Saturday"s events in Mariupol should make the EU and the U.S. representatives tighten new sanctions against Russia.

Mariupol shelling to trigger new sanctions

The foreign media continues to discuss Saturday's bombardment of Mariupol, which killed 30 civilians. "A missile strike against the Ukrainian city of Mariupol on Saturday should have awakened Western leaders to the seriousness of Russia's latest aggression in Ukraine," reads the American edition of The Washington Post.

"The crucial question is whether the West will now have the fortitude to respond to Mr. Putin with tangible measures of deterrence, rather than mere rhetoric. It won't be easy," journalists write, stressing that some European countries want to ease the sanctions, while Washington "insists it will act only in concert with Europe."

"At a minimum the European Union and United States should agree by Thursday to prepare deeper sanctions against the Russian economy and financial system and to set a deadline for making a decision on them. Steps should be considered against sectors that have been exempt until now, such as mining. Meanwhile, Western governments should expand and accelerate aid to the Ukrainian government, which is nearly bankrupt," The Washington Post writes.

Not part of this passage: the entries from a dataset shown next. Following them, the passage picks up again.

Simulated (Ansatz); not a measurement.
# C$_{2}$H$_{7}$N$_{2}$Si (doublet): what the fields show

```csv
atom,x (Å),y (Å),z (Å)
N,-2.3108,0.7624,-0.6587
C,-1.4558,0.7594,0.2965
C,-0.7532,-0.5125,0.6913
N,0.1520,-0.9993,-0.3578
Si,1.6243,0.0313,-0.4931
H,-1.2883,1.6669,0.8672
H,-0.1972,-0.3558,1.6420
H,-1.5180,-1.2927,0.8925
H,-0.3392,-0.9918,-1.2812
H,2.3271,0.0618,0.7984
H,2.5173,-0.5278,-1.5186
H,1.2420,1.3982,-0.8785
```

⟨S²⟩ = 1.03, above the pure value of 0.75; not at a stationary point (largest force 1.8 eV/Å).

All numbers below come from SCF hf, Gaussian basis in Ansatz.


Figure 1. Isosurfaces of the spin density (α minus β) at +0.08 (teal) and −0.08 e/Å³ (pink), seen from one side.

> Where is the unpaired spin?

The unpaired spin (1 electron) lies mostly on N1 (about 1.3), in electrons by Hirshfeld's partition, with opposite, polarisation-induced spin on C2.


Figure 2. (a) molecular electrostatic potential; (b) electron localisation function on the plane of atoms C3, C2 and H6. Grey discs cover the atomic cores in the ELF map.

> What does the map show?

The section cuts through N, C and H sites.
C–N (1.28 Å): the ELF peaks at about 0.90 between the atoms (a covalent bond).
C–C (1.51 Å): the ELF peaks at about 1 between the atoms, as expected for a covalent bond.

The newspaper"s journalists insist that the U.S. should take a more proactive position regarding the suppression of Russian aggression in Ukraine. "Mr. Obama should finally give serious consideration to providing Ukraine with the defensive weapons it has been pleading for — an "option" that has strong bipartisan support in Congress. The point is not to defeat the Russian army but to deter Mr. Putin. Russians are already suffering economic privation because of his adventurism; adding the prospect of heavier casualties could alter his calculus — or his political standing," the newspaper concludes.